At present, angel investment remains a viable option as we move through the end of 2022. Given that global inflation is predicted to rise to dizzying heights of 7.5% by the end of the year, money from venture capitals (VCs), government grants, and other traditional sources could be drying up.

Angel investors are a vital lifeline for early-stage startups seeking rapid growth. The benefits for angels themselves are significant too, ranging from significant returns on individual investments to strengthening their overall portfolio by contributing to innovation within their chosen industry. The relationship between angel investor and startup should therefore be one of mutual gain, whereby the angel can increase their asset value, and the startup can grow its business.

Business angels: A vital lifeline for the global startup ecosystem

The number of startups is increasing every year, with almost 5.4 million applications to form a new business filed in the USA alone in 2021. A majority of these companies are seeking to disrupt a traditional industry, bringing an innovative model to an existing market. But, in order to do so successfully, these businesses need funding, and relying on one single source alone is rarely sufficient.

Business angels take a significant risk when investing in early-stage startups. The price of investing is generally much lower than investing in more mature companies, but the risk is also significantly higher. Angels are investing in a business which doesn’t yet have much market share, and is not guaranteed to succeed. So, why take that risk?

Trust in the potential of early-stage businesses

Angel investing is riskier than other asset classes, and is less liquid, but has significant potential to offer greater returns in the long-run. Angel investors are said to expect a 30-40% return on investment, making investing in early-stage businesses a highly attractive asset class for many.

Business angels are also often able to acquire a larger stake in the businesses they invest in. The early-stage organisations to which they pledge their capital generally have cheaper shares than more mature companies. Consequently, angel investors can afford to grab a larger piece of the pie, and receive higher returns down the line. There will always be a risk associated with this, but if the risk pays off, the investor will receive a much bigger chunk of the profits when the company scales up and multiplies its value. Investing in smaller companies can therefore bring a significant return on investment – with risk, comes reward.

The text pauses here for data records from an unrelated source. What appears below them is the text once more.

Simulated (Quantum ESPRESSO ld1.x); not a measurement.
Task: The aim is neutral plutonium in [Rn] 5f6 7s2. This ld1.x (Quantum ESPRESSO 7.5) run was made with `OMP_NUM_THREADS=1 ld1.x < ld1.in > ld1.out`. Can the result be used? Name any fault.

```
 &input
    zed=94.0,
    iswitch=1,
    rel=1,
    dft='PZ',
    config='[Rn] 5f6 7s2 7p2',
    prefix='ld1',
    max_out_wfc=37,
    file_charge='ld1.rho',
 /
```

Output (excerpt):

Reaping the unique returns on investment

Inevitably, there are other benefits to investing in early-stage startups for business angels. Angel investors tend to be those with significant experience in their industry, who have perhaps already seen personal success in starting, managing, and growing businesses. Typically, they take a more altruistic approach to investment as a result, seeking to impart their knowledge to founders in the form of advice and strategic direction.

Angels tend to truly believe in the businesses and industries they support, whether that be by investing in green energy or digital transformation, for example. As such, angel investors often invest in impact startups, otherwise known as businesses which aim to build solutions to the United Nations Sustainable Development Goals. Such startups in the UK attracted a record £2 billion investment in 2021, marking a firm commitment to sustainable business growth. Angels want to back businesses that are contributing to the greater good of society, and in return, will experience reputational benefits derived from having a socially conscious portfolio.

Finally, angel investors are known for chasing after innovation. Startups can be among the most innovative businesses on the market, as they seek to contribute something new to their chosen industry. As such, those who invest in early-stage businesses are often directly contributing to innovation. When doing so, not only can investors acquire a sense of pride in contributing towards progress, but they support the market’s development as a whole. Then, if investing in other businesses within the same market, investors can ensure that their whole portfolio brings strong returns.

As the number of startups conceived continues to climb, it is likely that more and more investors will take a chance on smaller businesses. The potential is astronomical and goes beyond mere financial gain. Those who get ahead of the game and invest early are those most likely to reap the highest reward.